OPINION: The University has had at least £72 million in investment from the arms trade since 2012 - how do they not have blood on their hands?

BAE Systems Hawk T2 jets

Hawk T2 fighter jets are built by BAE Systems, which has invested £8.5m in the University in Sheffield since 2012/13.

Wikimedia Commons/Steve Lynes

A freedom of information (FOI) request has revealed that the University of Sheffield has made at least £72 million from the arms trade since 2012/13. The university has received investment from companies including BAE Systems, GKN and Boeing. From BAE alone, the university has made £8.5 million.

BAE Systems is the world's fourth largest arms producer. The Campaign Against Arms Trade (CAAT) have noted that they manufacture and trade in warships, tanks, missiles, aircraft, cyberintelligence and more. CAAT also stated that:

BAE’s Typhoon and Tornado aircraft have been central to Saudi Arabia’s devastating attacks on Yemen – attacks that have killed thousands and created a humanitarian disaster. Further Typhoon aircraft have been delivered to Saudi Arabia during the bombing and BAE and the UK government are pushing hard for a new contract.

‘Frightful means of destruction’

An openDemocracy investigation this year found that the UK government and BAE are so entrenched with one another that BAE is among companies which pay the salaries of Ministry of Defence staff, whilst securing high-paying government contracts, often without a competitive tender process.

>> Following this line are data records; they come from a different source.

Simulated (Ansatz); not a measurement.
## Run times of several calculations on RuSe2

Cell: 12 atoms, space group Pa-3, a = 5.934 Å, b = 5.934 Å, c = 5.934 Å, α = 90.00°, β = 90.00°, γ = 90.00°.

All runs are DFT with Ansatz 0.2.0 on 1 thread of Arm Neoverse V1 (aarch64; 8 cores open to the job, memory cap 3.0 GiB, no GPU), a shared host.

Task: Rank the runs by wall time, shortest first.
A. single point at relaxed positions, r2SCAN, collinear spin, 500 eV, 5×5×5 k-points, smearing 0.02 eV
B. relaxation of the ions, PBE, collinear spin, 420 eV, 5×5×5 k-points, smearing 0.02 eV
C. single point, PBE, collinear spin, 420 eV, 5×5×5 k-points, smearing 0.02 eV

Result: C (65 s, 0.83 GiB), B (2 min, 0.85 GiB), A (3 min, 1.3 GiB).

As recently as 2019 a number of human rights organisations filed a complaint with the International Criminal Court that claimed that BAE Systems, along with other arms manufacturers, were involved in alleged war crimes in Yemen.

GKN is a subsidiary of Melrose Industries, the world’s 69th largest arms company in 2020. Boeing is the second largest arms company in the world, and CAAT notes that their aircraft are used in military operations in Iraq, Afghanistan and Libya.

Responding to the information request, Sheffield councillor Minesh Parekh said:

There is a way to run a university and to generate knowledge to benefit humanity, rather than develop frightful means of destruction… Our Universities and colleges have a public duty to promote careers in professions that advance social, economic and climate justice.

Neo-colonialism

It’s a choice for the University of Sheffield to make money from arms manufacturers – a choice that’s entirely in line with the marketisation of higher education.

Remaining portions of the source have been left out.